Choreography – Tero Saarinen


Music Composed and Performed by Jarmo Saari


Sound Design – Heikki Iso-Ahola


Queen Elizabeth Hall


23 – 24 May, 2008

 

 

 

THE IMPOSTERSary Couzens

A review by Mary Couzens for EXTRA! EXTRA!

 

Tero Saarinen Company of Finland’s paradoxical, surreal Next of Kin resurrects childhood dreamscapes of the nightmarish kind with its dancers every ghoulish gesture and grimace. The company’s main sources of inspiration for this inventive production are vintage horror films, which, we often dub as ‘kitsch’ in adulthood, in our foolhardy (as the company proves) attempts to suppress the long-buried, but nonetheless potent fears they inspired in us as children.


As a great fan of both vintage horror movies, and innovative dance, I looked forward to this production with eager anticipation, and I was not disappointed on either count. Next of Kin features unique, imaginative choreography and chaotically controlled dance, as well as cryptic lighting and costumes, and a soundscape and music especially designed to dreg up inner demons.


As an unidentifiable, mournful sound is heard in the darkness, a Tibetian horn calls out to its ancestors. The silhouette of a man appears behind a transparent veil stretching across the stage, separating him from the audience. He stands alone against the inky darkness, a soft light piercing through the shadows around him.  Suspense gathers as he slowly turns, seemingly assessing the blank spaces around him, stroking the rim of the glass he holds, generating a permeating, high-pitched sound. His wild hair and beard give him a half man, half beast appearance and his Shakespearean jacket and seventeenth century, stripped knee breeches suggest that he’s been time-travelling through various centuries. As he drops to his knees, his bearded face is illuminated and, the ambient, escalating tones of the nocturnal, cinematic soundscape begin to dwarf him, indicating that his worst nightmares are about to take shape. Suddenly, all is darkness.
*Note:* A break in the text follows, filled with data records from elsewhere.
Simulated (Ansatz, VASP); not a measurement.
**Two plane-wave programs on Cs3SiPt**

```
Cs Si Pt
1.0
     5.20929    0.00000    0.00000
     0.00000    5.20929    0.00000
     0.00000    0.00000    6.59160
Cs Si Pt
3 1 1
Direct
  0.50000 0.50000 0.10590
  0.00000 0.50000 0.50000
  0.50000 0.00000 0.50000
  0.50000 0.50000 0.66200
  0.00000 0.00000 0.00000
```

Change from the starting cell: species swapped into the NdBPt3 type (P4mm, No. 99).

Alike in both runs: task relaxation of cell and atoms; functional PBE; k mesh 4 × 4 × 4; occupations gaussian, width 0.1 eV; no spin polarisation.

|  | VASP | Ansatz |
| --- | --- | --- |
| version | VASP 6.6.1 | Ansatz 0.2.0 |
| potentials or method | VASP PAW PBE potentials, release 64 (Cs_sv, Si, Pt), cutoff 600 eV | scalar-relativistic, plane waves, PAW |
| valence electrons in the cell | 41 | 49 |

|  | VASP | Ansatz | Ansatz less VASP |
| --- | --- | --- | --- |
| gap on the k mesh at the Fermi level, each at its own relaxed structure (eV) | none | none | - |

As dim light materialises, a procession of black, faceless phantoms writhe and reach for something only they can fathom. They form an intriguing, yet curiously unsettling pageant. The dreamer searches for a way out, through the veil, but must face the fact that he is trapped. This deeply psychological scenario with its eerily discordant choreography and oddly familiar, subverted soundscape, could, and does lead anywhere.
Tero Saarinen Company’s approach to their combo of subconscious ramblings and the stuff that bad dreams are made on is an indisputably unique one. Their Director’s highly original, simultaneously pathos and humour generating choreography and his long term creative team’s combination of generic, yet distinctively recognisable, versatile costumes, courtesy of Erika Turunen, alternately striking and soft, monotone streaked with Frankenstein green and vampire purple lighting and set, (which, consisted mostly of lighting and black velvet curtains) designed by Mikki Kunttu, and somewhat campish, yet inexplicably unclownish make-up and wigs, the latter of which, through disappearances, reappearances and switching, was the visual equivalent of listening to a record on the wrong speed, by Pekka Helynan.  As if that wasn’t enough to make this production unique, for this outing, the company also collaborated with inspired multi-musician, composer (and protagonist), Jarmo Saari as well as Sound Designer supreme, Heikki Iso-Ahola.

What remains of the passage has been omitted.